The only statewide, student-run exit poll in the nation
BYU political science professors Kelly Patterson and Quin Monson didn't get much sleep in the days leading up to Nov. 2. Then again, neither did statistics professors Howard Christensen and Dan Williams, Dale Cressman and Robert Walz of the Communications Department, or Mark Phillips of KBYU, not to mention countless others.
Patterson and Monson, who co-teach a class on exit polling, were only two members of a team that spanned disciplines, departments and even colleges to put together the KBYU/Utah Colleges Exit Poll, now in its 22nd year.
The College of Family, Home and Social Sciences, the College of Physical and Mathematical Sciences, and the College of Fine Arts and Communications all played a vital role in organizing the only statewide, student-run exit poll in the nation.
On Election Day, some 1,000 student volunteers from eight universities fanned out to polling places across Utah to survey voters as they left the voting booths. The collected results were used to project winners on Election Night and now serve as an invaluable database for researchers looking to understand voting behavior in Utah.
Political science undergraduates wrote the survey and then recruited and trained the volunteer pollsters under the guidance of Patterson and Monson. Both undergraduate and graduate statistics students designed the survey sample with the help of Christensen and Williams. And broadcast communications students - mentored by Cressman and Walz and producer Mark Phillips - produced the Election Night coverage on KBYU, featuring the results of the poll and related commentary.
To see the fruits of this large-scale collaboration, voters only had to read the papers or watch TV in the days after the exit poll accurately predicted the six races it called. On Election Night, television channels 2, 4 and 13 carried parts of KBYU's coverage, and the next day the Salt Lake Tribune featured BYU's numbers in several articles. Tribune columnist Vince Horiuchi referred to the students as the "best pollsters" in a column about election coverage highs and lows.

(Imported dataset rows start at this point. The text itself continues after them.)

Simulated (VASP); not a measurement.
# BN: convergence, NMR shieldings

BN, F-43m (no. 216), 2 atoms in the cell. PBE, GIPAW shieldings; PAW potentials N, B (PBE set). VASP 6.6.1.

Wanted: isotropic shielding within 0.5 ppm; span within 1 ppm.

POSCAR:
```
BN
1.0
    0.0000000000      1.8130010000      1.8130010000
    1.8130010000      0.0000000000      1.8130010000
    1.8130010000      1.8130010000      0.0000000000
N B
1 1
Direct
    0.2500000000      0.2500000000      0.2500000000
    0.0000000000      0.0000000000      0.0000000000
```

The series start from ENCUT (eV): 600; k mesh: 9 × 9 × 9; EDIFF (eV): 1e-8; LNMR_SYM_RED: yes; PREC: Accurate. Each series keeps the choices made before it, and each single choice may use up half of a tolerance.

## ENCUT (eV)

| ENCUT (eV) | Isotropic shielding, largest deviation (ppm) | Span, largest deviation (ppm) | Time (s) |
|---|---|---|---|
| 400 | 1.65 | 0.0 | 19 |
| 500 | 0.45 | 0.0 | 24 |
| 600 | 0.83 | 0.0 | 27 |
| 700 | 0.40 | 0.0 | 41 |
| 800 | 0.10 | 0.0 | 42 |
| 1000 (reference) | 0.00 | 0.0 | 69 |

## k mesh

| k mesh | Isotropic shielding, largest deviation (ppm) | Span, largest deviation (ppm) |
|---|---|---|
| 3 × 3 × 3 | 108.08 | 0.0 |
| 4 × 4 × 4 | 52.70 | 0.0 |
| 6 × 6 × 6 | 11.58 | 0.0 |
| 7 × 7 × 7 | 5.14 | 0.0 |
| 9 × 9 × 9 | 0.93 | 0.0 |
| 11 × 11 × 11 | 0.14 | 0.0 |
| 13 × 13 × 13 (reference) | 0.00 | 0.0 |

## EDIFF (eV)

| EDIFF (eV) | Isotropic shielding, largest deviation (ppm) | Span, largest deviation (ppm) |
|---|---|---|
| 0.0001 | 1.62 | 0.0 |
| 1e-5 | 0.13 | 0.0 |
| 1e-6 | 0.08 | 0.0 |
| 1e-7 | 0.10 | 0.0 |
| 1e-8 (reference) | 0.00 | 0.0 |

Those who worked on the project agree it proved more rewarding than taxing.
"There were a lot of meetings," said Phillips, who produced not only the Election Night broadcast but also several student-organized candidate debates. "But when we have students who rise to the occasion, that's always gratifying for me."
The exit poll was the brainchild of David Magleby, now dean of the College of Family, Home and Social Sciences, who in 1982 was a young political science professor new to campus.
He called up statistics professor Howard Christensen and said he was putting together an exit poll as an educational experience for the students.
Christensen signed onto the project and in time the Statistics Department assumed more and more of the planning burden. Today Christensen is the only member of the original team who is still involved with the exit poll.
"This is an exciting experience every two years," he said. "There's nothing quite like the pressure of getting into the TV studio and being asked, 'Can we call this race? Should we call this race?'"
It's a rush that makes up for all the hours spent in meetings, and all the sleepless nights, the professors agreed.